Flat Screen TV Mounting

Post date: Apr 18, 2018 9:05:05 PM

Focusing in on Flat Screen Mounting - The Ins and Outs, Ups and Downs

Knowing a little beforehand can save a lot of money when it comes to mounting a flat panel TV. Cost of professional installation can run anywhere from $150-$350, depending on the size of the TV and where it is being installed. However, if you are up to some precision measuring and can handle driving a few screws, a couple good strong friends, you can do a good job mounting your new TV yourself in just a an hour or two.

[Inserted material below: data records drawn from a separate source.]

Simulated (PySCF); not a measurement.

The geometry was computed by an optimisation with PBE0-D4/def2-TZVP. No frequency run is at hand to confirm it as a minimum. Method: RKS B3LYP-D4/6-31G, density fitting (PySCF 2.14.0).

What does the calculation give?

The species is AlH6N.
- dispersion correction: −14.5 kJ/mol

Now, there’s no reason to get overwhelmed by all the different wall-mount makes and models. Really, they are all pretty much just variations of three basic styles. The primary difference between them is how much they allow you to adjust the TV’s screen. Adjustability is important for screen positioning for viewing, and important for picture quality. The picture on a TV screen is clearest when viewed straight on, just like you find with a computer monitor.

The majority of the wall plates, on commonly available mounts, will let you slide the TV to the left or right a few inches, so the plate doesn’t have to be perfectly centered where the TV will hang. However getting the plate at the perfect height often proves a bit trickier – taking some folks two or even three installations before they get it right. To avoid a wall full of screw holes, try this trick:

First, screw the brackets to the TV following the instructions. The screw holes in the back of the TV may be hidden by plastic plugs – just pry them off. Then hang the wall plate on the brackets so the complete mount is attached to the TV. Prop the TV against the wall and measure the distance from the bottom of the TV to the center of each row of mounting holes on the back plate. On the wall, measure the same distances up from the tape and make marks at the stud locations. Check the marks with a level to make sure they’re perfectly level horizontally.

Now drill your holes at the marks. The holes should be about 1/8 in. smaller than the lag screws. If the manufacturer didn’t include lag screws, check the instructions and pick up the recommended size at a hardware store or home center. Then just screw the plate to the wall using a ratchet wrench and socket.

Suggested Tools Needed For the Job

Have the necessary tools for this how to mount a TV DIY project lined up before you start—you’ll save time and frustration.

  • 4-in-1 screwdriver
  • Adjustable wrench
  • Cordless drill
  • Drywall saw
  • Level
  • Socket/ratchet set
  • Electronic stud finder
  • Tape measure
  • Utility knife

Suggested Materials for this Project

So a mount that offers more adjustability gives you a clearer picture in more situations and could even increase your options for where you can place the TV within the room.Most flat TVs are designed to be a wall mounted TV but be double check that yours is before you shop for a mount. Look for “VESA” (Video Electronics Standards Association) on the manual or the TV itself, followed by a number such as “VESA 75” or "VESA 50". Any mount with the same VESA number will work with your TV. Also consider wiring before you choose a mount. If you plan to run wiring inside your walls, the mount design may determine how and where you can install an outlet and cable connections. As usual a little pre-planning can go a long way.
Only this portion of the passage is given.